HUGHES, Thomas (d.1626), of Gray's Inn and Wells, Som.

Published in The History of Parliament: the House of Commons 1558-1603, ed. P.W. Hasler, 1981
Available from Boydell and Brewer

Constituency

Dates

Family and Education

?s. of Thomas Hughes of Cheshire by Catherine, da. of Mathew ap Griffith. educ. ?Shrewsbury 1562; Queens’, Camb. 1571, BA 1575, MA 1579, fellow 1576-82; Gray’s Inn 1579, called 1585. m. Frances, da. of Nicholas Mynn, 2s. 3da. Kntd. 4 Nov. 1619.1

Offices Held

J.p.q. Som. from c.1593; prothonotary and clerk of the Crown, Brec., Glam., Mon., Rad. 1616; dean of the chapel at Gray’s Inn 1618.2

Biography

In some unascertained way, Hughes attracted the notice of the Queen who, 24 Apr. 1576, asked the master and fellows of Queens’ to elect him to a vacant fellowship. After further pressure from the Privy Council some three months later Hughes was elected, staying long enough to take his MA before entering Gray’s Inn to begin a legal career.3

That it was this man who sat for Lyme Regis (presumably through the influence of the Earl of Warwick) in the 1586 Parliament is clear from D’Ewes’s statement that on 13 Mar. 1587 the bill against fraudulent conveyances made by fugitives was delivered to Mr. Hughes of Gray’s Inn. Warwick’s brother, the Earl of Leicester, was chamberlain of Chester and had considerable interests in that part of the country, and it is possible that it was through him that Hughes first came to the notice of the Queen.

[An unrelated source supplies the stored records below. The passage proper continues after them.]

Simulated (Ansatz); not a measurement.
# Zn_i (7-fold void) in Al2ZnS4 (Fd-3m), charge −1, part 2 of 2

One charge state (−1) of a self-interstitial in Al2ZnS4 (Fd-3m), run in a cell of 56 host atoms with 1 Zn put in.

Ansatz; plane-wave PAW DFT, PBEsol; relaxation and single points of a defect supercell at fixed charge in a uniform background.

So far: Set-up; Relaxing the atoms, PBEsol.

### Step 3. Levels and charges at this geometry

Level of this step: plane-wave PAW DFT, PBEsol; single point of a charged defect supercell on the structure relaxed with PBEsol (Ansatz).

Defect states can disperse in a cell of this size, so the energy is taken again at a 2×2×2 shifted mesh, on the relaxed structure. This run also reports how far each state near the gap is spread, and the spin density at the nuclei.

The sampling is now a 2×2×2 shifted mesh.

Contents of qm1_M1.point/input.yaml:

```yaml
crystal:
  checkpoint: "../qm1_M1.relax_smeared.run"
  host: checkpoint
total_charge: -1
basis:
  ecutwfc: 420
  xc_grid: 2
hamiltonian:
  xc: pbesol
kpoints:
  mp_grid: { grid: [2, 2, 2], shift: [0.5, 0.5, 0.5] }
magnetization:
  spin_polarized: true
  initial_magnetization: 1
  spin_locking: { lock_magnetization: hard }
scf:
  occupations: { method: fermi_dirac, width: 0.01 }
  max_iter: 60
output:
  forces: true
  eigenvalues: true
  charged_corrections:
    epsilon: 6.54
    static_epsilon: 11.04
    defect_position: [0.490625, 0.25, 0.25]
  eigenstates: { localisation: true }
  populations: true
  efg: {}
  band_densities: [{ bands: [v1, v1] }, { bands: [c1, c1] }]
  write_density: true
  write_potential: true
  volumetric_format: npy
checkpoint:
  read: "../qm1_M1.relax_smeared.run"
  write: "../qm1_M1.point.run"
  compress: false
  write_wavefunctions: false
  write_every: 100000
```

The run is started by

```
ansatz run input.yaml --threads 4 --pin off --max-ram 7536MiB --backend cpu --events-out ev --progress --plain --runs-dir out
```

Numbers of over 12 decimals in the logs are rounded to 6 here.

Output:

After his career at the bar, Hughes returned to Somerset, where he was an active justice. He was knighted in 1619, and died intestate before 13 May 1626, when administration both of his goods and those of his wife, Lady Frances Hughes, was granted to Thomas, his son and heir. Hughes was author of The Misfortunes of Arthur, a tragedy in blank verse on the Senecan model, performed before the Queen during the Gray’s Inn entertainments at Greenwich in February 1588. Modern critics have seen in the play an allegory, in ‘justification for the execution of Mary Stuart’.4

Ref Volumes: 1558-1603

Author: Roger Virgoe

Notes

  • 1. Vis. Som. (Harl. Soc. xi), 59.
  • 2. CSP Dom. 1611-18, p. 415; G. Inn Pens. Bk. i. 232.
  • 3. CPR, 1558-60, p. 327; Peck, Desiderata Curiosa, iii. 4-5.
  • 4. Pens. Bk. i. 66, 78, 100, 177, 232; APC, 1618-19, pp. 471-2, 474-5; PCC admon. act bk. 1626, f. 80; CSP Dom. 1623-5, p. 89; Som. Q. Sess. Recs. (Som. Rec. Soc. xxiii); DNB, x. 188; I. Ribner, The Eng. Hist. Play in the Age of Shakespeare, 229-36; D’Ewes, 414; N. and Q. cc. 371-3.